Around 8pm last night, I finished Wise Up! For those of you who don't know, this is a musical I've been working on for about two years. It's a full-length play, with a cast of a dozen and about 30 songs, each of which had to be notated and recorded. The first staging of the play will take place in Jan 2011.
I find it tiresome when people talk about the process of working instead of just letting the work talk, but I'm going to indulge in this because, dammit, I finished! This is the first thing I've completed that took years, rather than weeks, months, or a semester, and I have things to say about that!
I have friends who may read this note who have finished things that took years: novels, dissertations, complex code projects. And I'm sure they faced challenges that they hadn't foreseen when they started; challenges related to the sheer length of time and amount of work produced in that time.
For example, there's the matter of internal consistency. Not just factual consistency, but consistency in terms of quality and point of view. Doing this much work causes one to change, grow, and improve, so that the work completed at the start may not resemble the work completed at the end.
There were many such challenges (stamina, maintaining interest, keeping the faith), but the one I'm most interested in, right now, is the challenge of when to say a piece is "done".
What do I mean when I say "done", anyway? Is what I've written perfect? Could it be added to? Edited? Waitaminute, didn't I finish this play a year ago? And haven't I been hawking tickets to it online for a month? It wasn't completed then?
"Done" is especially problematic in theatre, where scripts often change right up to opening night. And it's not like having a novel printed, where the act of publishing sort of establishes a finish line. Even if hundreds of people see the play, that wouldn't preclude me from changing it later, basically up to the point that I sell it to someone (should that point ever come).

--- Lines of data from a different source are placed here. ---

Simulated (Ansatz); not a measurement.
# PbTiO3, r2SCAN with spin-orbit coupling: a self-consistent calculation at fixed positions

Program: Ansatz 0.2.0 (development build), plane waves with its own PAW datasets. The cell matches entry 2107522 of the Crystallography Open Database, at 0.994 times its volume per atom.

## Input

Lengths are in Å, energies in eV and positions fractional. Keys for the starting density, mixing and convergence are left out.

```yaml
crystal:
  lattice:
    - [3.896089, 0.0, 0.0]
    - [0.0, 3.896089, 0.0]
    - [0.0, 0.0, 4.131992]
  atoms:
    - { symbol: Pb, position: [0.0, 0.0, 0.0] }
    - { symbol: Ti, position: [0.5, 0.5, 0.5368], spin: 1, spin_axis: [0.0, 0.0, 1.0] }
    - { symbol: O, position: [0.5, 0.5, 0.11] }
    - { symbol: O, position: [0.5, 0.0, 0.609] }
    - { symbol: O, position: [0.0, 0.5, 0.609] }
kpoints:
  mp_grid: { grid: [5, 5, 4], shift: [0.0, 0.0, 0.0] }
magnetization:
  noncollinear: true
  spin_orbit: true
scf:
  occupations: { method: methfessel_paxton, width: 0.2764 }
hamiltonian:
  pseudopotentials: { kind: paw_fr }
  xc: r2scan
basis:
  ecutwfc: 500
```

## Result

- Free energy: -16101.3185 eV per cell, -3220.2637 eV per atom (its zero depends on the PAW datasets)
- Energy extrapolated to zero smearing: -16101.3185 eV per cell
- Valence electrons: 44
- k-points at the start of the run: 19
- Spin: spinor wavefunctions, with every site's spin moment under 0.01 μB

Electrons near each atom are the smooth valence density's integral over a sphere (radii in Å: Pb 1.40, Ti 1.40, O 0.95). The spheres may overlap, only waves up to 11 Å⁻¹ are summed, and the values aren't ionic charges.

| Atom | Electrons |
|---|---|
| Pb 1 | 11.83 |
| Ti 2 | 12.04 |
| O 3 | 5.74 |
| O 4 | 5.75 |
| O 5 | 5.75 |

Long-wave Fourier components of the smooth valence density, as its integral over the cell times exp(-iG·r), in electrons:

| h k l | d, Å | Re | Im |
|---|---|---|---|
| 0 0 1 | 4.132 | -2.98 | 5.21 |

So, yes, it could definitely be improved upon. There are notation inconsistencies. The rehearsal tracks are quick and ugly. There are months of work ahead, should I ever wish to get this piece published or submit it to a festival.
Depending on the play's future, there are thousands of person-hours still to put in. Typically, a full-length musical, properly funded, is more like a movie than anything else, with script doctors, lyricists, book writers, arrangers, and countless assistants and notators putting in time, not to mention everything that the directors and actors who initiate the staging and the roles bring to a first-time production.
By comparison, my work is more like "outsider art": one relatively untrained person's quixotic project that he completes for no other reason than that he must. I'm fortunate to be part of an extended community that can rally, gather talent together, and stage a production like this.
So it's not done. And yet, in another sense, it was done months ago. Actors have had scripts and music in their hands for many weeks, though the scripts have changed a bit and not all the music was ready. And the initial treatment of this play, a much shorter version, but with the same story, was developed a year ago for Peninsula Metropolitan Community Church.
So there've been many "done's" along the way, and there are probably more to come. Yet, despite the multiphasic nature of this work, around 8pm last night, I passed a milestone.
The biggest milestone, really.
Two years ago, I had this idea. Gold, Frank, and Myrrh sounded like fun, evocative drag names. Turning semi-biblical Christmas characters into draq queens would give me the opportunity to write, in a clever and irreverent way, about gender, religion, gay culture, and queer family. I had a lot to say. It took awhile.
And, with music, writing something isn't the same as writing something down. Writing it down can be a tedious process. But now it's done.
The scripts are out there, as are the lead sheets and rehearsal tracks. If I died today, someone (hopefully, the amazing cast and crew of the current production!) could take these materials and present the play in full, intact, as I wrote it.
Yes, mounting a production is a whole other process, and a huge one, and there's much, much to do. But the writing, and the writing things down, are done.
Done.
So what does this mean? What's next?
Well,the multiple hours and days at the computer and piano can let up a little. I sacrificed and endangered a lot to get here, so some things need to be remediated. I can get into the gym more regularly. I can get to class and try to rescue my grades from real calamity.
I'm in a production of Putnam County Spelling Bee at NDNU, where I am in grad school, so I jump right into that.
I have another project already begun that will serve as my Master's Thesis, provided I can keep a high enough G.P.A. to stay in school. I have Christmas at PMCC, and two songs commissioned by members there that are long overdue for completion.
Others will decide what value this play has as art or entertainment. And I will judge it for myself, when I've got a little distance from it. But, for now, what the completion of this play means for me is this: it proves that, whatever my training or ability, I'm not doing this as a hobby. It's something I'm willing to strive for. It's something I've ordered my life around (with indulgence from my longsuffering partner, Cody). It's so much more difficult than the casual songwriting I've done my whole life. But I know that I'll do it again. In fact, I can't wait.